Texas temperature indicators

A Texas Department of Agriculture Weather Bureau map, "Mean Isotherms and Prevailing Winds in Texas for the Year 1916," indicates the most favorable counties for oil and gas exploration to be Panola, Rusk, Stephens, Eastland, Fort Bend, and Brazoria (Fig. 3) [92,603 bytes].

The Texas map betrayed the location of the East Texas oil and gas field long before its conventional discovery in 1930. The simple mapping of infrared measured surface temperatures under acceptable conditions appears to be faster, simpler, more inclusive, and more accurate (Fig. 4) [159,041 bytes].

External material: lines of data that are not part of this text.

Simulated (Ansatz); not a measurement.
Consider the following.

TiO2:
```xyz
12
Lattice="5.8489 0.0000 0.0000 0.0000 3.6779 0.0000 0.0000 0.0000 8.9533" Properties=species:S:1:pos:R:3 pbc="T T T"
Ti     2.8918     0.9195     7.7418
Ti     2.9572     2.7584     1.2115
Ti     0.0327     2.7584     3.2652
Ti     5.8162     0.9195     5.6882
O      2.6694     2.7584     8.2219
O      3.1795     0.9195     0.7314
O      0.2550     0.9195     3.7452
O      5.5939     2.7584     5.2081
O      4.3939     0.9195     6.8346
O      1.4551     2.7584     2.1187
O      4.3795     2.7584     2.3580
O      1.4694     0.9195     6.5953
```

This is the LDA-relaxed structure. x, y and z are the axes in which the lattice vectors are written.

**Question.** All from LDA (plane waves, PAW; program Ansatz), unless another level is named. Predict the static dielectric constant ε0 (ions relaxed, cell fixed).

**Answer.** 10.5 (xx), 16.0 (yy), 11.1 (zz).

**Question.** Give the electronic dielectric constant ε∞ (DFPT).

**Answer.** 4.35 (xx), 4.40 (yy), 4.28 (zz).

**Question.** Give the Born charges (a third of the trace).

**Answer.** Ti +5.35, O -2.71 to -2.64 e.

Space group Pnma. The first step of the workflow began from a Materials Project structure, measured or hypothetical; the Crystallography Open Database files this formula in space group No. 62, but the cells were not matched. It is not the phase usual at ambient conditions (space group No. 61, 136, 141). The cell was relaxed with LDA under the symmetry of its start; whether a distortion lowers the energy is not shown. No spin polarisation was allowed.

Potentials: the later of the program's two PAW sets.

Existing subsurface temperature gradient maps can be of considerable value in identifying "new" reserves. The simple observation of a 1947 map shows the most favorable area for deeper drilling to be the prolific Delaware basin that would wait until the early 1960s to be "discovered" by drilling existing wells deeper (Fig. 5) [70,211 bytes].

Nonvugular reservoirs contain untold millions of pore spaces within which oil is found in contact with connate water that wets the internal pore surfaces (Fig. 6) [23,522 bytes]. In addition to oil being much more thermally insulative than water, oil and water are immiscible, with every oil-water interface providing a perfect barrier against buoyancy type (natural) convective heat transfer.

Other methods compared

Important comparisons between temperature and seismic methods for exploration can be made.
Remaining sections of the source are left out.